Hi Kuninori,
there seems to be a problem in the simple-card using the following device tree fragment:
sound { compatible = "simple-audio-card"; simple-audio-card,format = "i2s"; [snip] simple-audio-card,bitclock-master = <&dailink0_master>; simple-audio-card,frame-master = <&dailink0_master>;
simple-audio-card,cpu@0 { sound-dai = <&sai6>; };
simple-audio-card,cpu@1 { sound-dai = <&sai5>; };
dailink0_master: simple-audio-card,codec { sound-dai = <&wm8904>; }; };
Just for the background, I have hardware with the LS1028A which only have unidirectional SAIs. But two of those SAIs (one for playback and one for capture) are connected to one codec (with a shared bit and frame clock).
So I thought the example in the simple-card bindings makes sense for my case. Although I don't really know what "(Mixing)" means.

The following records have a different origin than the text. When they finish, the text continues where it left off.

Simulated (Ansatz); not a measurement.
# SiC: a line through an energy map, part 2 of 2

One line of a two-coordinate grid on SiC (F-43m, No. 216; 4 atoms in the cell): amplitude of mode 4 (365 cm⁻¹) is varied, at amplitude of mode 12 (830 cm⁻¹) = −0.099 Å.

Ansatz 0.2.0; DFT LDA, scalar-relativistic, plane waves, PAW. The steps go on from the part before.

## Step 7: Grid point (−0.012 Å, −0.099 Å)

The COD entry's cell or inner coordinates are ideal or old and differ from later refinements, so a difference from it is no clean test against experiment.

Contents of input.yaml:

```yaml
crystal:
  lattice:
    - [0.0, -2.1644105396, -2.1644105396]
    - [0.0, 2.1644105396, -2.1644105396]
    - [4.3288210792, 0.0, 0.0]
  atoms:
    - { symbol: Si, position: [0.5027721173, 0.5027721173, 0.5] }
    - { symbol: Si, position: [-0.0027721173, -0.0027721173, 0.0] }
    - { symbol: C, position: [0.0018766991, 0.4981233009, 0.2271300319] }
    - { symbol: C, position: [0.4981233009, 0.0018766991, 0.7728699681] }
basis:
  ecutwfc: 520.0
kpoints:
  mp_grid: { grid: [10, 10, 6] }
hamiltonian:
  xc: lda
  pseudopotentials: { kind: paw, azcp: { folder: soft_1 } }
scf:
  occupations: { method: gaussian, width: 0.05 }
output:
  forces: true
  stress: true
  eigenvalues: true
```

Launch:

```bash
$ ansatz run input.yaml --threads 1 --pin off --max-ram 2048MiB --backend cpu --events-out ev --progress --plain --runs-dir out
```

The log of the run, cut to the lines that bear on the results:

Nevertheless, using the fragment above, the kernel oopses or fails to probe the hardware. I've traced that back to the following: - the count is correct: the kernel reports "link 2, dais 3, ccnf 0". please note the 3 dais here. - but simple_dai_link_of() will always "allocate" two dais from the pool:
cpu_dai = dai_props->cpu_dai = &priv->dais[li->dais++]; codec_dai = dai_props->codec_dai = &priv->dais[li->dais++];
While this still works for the first link, the second one will fail because codec_dai will not be valid.
Btw, converting that to two explicit dai-link nodes, the dai count will be 4 and it will work.
Is my use case correct or should I use the two explicit dai-link nodes? But in any case there seems to be a bug in simple-card.